Thursday, March 19, 2015
Most voters think the Democratic Party should look for a presidential newcomer in 2016, and over half of Democrats don't disagree.
A new Rasmussen Reports national telephone survey finds that 54% of Likely U.S. Voters believe Democrats should look for a fresh face to run for president in 2016 rather than promote a candidate who has already run in the past. Only 22% think Democrats should go with a candidate from the past. Just as many (23%) are not sure. (To see survey question wording, click here.)
Ask Likely Democratic Voters that same question, and a plurality (44%) believes the party should promote a candidate who has already run in the past. That’s no surprise, given that Hillary Clinton, who unsuccessfully sought the Democratic presidential nomination in 2008, is the overwhelming favorite for 2016.
What is surprising, though, is that 57% of Democrats won’t commit to someone from the past, with 36% who think their party needs a fresh face and a sizable 21% who are undecided.
Of course, by comparison, when Mitt Romney was flirting with running again next year, 64% of all voters said Republicans should look for a fresh face to run for president in 2016, and 60% of Republicans agreed.

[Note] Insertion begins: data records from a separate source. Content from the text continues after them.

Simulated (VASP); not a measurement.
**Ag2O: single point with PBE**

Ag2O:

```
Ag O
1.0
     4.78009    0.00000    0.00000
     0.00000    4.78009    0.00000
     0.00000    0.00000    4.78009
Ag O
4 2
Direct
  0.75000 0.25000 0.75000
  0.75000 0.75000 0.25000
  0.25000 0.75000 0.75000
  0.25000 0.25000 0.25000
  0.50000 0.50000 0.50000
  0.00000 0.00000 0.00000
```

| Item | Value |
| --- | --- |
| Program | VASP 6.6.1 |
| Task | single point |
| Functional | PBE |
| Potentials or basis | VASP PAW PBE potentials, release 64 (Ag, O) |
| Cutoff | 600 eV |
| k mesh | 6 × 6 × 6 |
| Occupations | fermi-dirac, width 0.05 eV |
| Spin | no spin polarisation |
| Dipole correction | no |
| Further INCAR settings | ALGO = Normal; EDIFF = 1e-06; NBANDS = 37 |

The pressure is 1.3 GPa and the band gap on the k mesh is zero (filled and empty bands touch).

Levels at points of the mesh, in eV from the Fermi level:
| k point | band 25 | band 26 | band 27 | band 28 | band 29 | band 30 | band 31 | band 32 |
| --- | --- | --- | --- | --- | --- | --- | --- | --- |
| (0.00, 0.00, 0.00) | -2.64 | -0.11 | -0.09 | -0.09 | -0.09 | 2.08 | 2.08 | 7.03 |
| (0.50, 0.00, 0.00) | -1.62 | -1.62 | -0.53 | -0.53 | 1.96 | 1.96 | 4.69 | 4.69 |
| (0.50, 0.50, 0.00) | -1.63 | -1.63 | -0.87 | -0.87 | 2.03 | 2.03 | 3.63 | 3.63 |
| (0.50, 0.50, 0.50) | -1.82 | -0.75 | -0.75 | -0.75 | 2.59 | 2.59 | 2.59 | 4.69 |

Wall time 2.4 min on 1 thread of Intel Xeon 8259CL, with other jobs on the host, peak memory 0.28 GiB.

Forty-eight percent (48%) of voters share a favorable opinion of Hillary Clinton, while 49% view her unfavorably. This includes 21% with a Very Favorable view and 33% with a Very Unfavorable one.
In September, 53% viewed Clinton favorably, 45% unfavorably. In December 2012 when she announced her intention to step down as secretary of State, Clinton was still the most popular member of President Obama’s cabinet, viewed favorably by 61% of voters.
The survey of 1,000 Likely Voters was conducted on March 16-17, 2015 by Rasmussen Reports. The margin of sampling error is +/- 3 percentage points with a 95% level of confidence. Field work for all Rasmussen Reports surveys is conducted by Pulse Opinion Research, LLC. See methodology.
Voters have national security concerns about Clinton’s recently disclosed use of a private e-mail provider while serving as secretary of State but aren’t as sure she was trying to hide anything. More troubling are the large donations made to the private Clinton Foundation by foreign governments while Clinton was the nation’s chief overseas diplomat.
Eighty-four percent (84%) of Democrats have a favorable opinion of Clinton. Predictably, 80% of GOP voters view her unfavorably, and 70% think Democrats should look for a fresh face next year.
Perhaps of greater concern to Democrats is the finding that 56% of voters not affiliated with either major party also view Clinton unfavorably, including 34% with a Very Unfavorable opinion. Fifty-eight percent (58%) of these voters think the Democratic Party should find someone new to run in 2016.
The older the voter, the more likely he or she is to have an unfavorable opinion of Clinton.
Sixty-five percent (65%) of blacks and 56% of other minority voters share a favorable view of the former first lady and U.S. senator. Fifty-four percent (54%) of whites hold an unfavorable opinion of her.
Among voters who think Democrats need to run a fresh face next year, 32% view Clinton favorably. But this compares to 80% favorables among those who believe the party should promote a candidate who has run in the past. Fifty-two percent (52%) of voters who are undecided also have a favorable opinion of Clinton.
Elizabeth Warren and Joe Biden jump to the head of the list of Democratic contenders if Clinton chooses not to run for president in 2016.
More voters than ever think the circumstances surrounding the murder of the U.S. ambassador and three other U.S. Embassy employees in Benghazi, Libya will hurt Clinton if she runs for president in 2016.
Only 28% of voters think Clinton and Obama like each other, but 75% think the president is likely to endorse her over other Democratic contenders if she runs next year.
Wisconsin Governor Scott Walker has surged to the front of the pack of Republican presidential hopefuls in recent weeks, and he now gives Clinton a run for her money.